It's rather dishonest to compare Ayn Rand to the Soviets, there is a huge difference between kicking people out of your little club and sending them to Siberia. The philsophical difference from an Objectivist standpoint is force, the practical is death.

Read Rand's piece on "Objectivist ritualists" in The Romantic Manifesto to see that she was quite aware of the problem of too much cult-like behavior.

I do not agree with the characterization by the ARI of a "closed system" (which is why I'd rather associate with TAS), but that is a merely semantic matter of definition, and does not lead one to the absurdity that a PHILOSOPHICAL SYSTEM becomes obsolete as soon as a computer does, or some psychologist does work on "biases."

Both TAS and ARI are busily updating Objectivism (the latter wouldn't call it that) with more inductive reasoning to accompany Rand's largely deductive writings, but I don't see where the hell you get the claim that ARISTOTLE IS A SPECIAL CASE OF BAYES. For Rand or any other Objectivist to deal with Bayes is absurd, because Bayes starts by defining it's own central concept, probability, as the DEGREE OF SUBJECTIVE BELIEF. Objectivism has nothing to gain from such a thing, except in appropriating the math and adapting it if possible to an objective system (I'm not a mathemetician, so I'm not qualified to say whether such a thing would be possible. Nor does one gain any understanding of the nature of rationality (e.g. answer the question what is it rational for me to think) from as you recommend
" Studying up on the math of probability theory and decision theory. Absorbing the cognitive sciences like evolutionary psychology, or heuristics and biases. Reading history books..."
You seem to be confusing the role of philosophy. Philosophy does not exist to absorb what the special sciences say and spit it back out. Philosophy, and a philosophical concept like "rationality," cannot be defined or dictated to by science. Learning about some inherent "bias," or what people WANT to believe, tells you nothing about the truth or falsity of that proposition. At best, it might tell you how useful your efforts to persuade them of a proposition might be Reading history will tell you whether a given political move (assuming it's happened before, which has nothing to do with Objectivism of course, there is no complete historical capitalism by the Objectivist definition) empirically gets the result it seeks (which often aids in identifying rationality's opposite), but it will tell you nothing about the degree to which it is rational to trust the empirical, nor what a rational result to seek is, that is philosophy's domain. The math of probability theories and decision theories may have descriptive use (i.e. helping you know how to deal with people who think in the manner described), but until you show me one that doesn't rely on subjectivism as a de facto axiom, they can't tell you in the general case anything about how to be rational as such.

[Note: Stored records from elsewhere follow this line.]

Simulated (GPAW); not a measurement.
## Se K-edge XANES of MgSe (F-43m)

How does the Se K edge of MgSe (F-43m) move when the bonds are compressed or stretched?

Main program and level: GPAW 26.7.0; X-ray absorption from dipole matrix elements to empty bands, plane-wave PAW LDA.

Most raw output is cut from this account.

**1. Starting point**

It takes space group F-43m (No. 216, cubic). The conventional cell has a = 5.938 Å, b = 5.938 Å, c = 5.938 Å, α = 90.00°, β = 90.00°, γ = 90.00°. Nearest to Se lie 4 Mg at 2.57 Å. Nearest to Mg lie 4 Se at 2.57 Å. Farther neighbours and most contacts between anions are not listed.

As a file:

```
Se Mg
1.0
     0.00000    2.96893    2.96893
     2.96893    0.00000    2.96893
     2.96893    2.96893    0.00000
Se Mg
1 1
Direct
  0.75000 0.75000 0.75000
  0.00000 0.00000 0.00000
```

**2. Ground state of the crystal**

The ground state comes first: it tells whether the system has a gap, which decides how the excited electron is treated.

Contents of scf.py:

The entire point of philosophy is to provide constant truths, that last forever, or (if you're Kant) constant falsehoods that last almost as long.

Oh and Adirian, to dismiss a philosophy simply because of the order of events, is absurd, and to claim her "personal values" were "subjective" without evidence, is worse. Next you'll tell me that because the idea of atoms predated the case for them, there is no such thing as an atom. For one thing, the order of her writings does not necessarily indicate the order of her ideas, for another what is at one point whim can later be redeemed with the case at no cost to the ideas, regardless of what it makes you think about her personally.

Find one value in Objectivism she did not make a case for without relying on subjectivism. That is the only way you can regard that value as being subjective. Now if you want to say the case was inadequate, I'd still love to hear it, but it wouldn't establish "subjectivism," only error.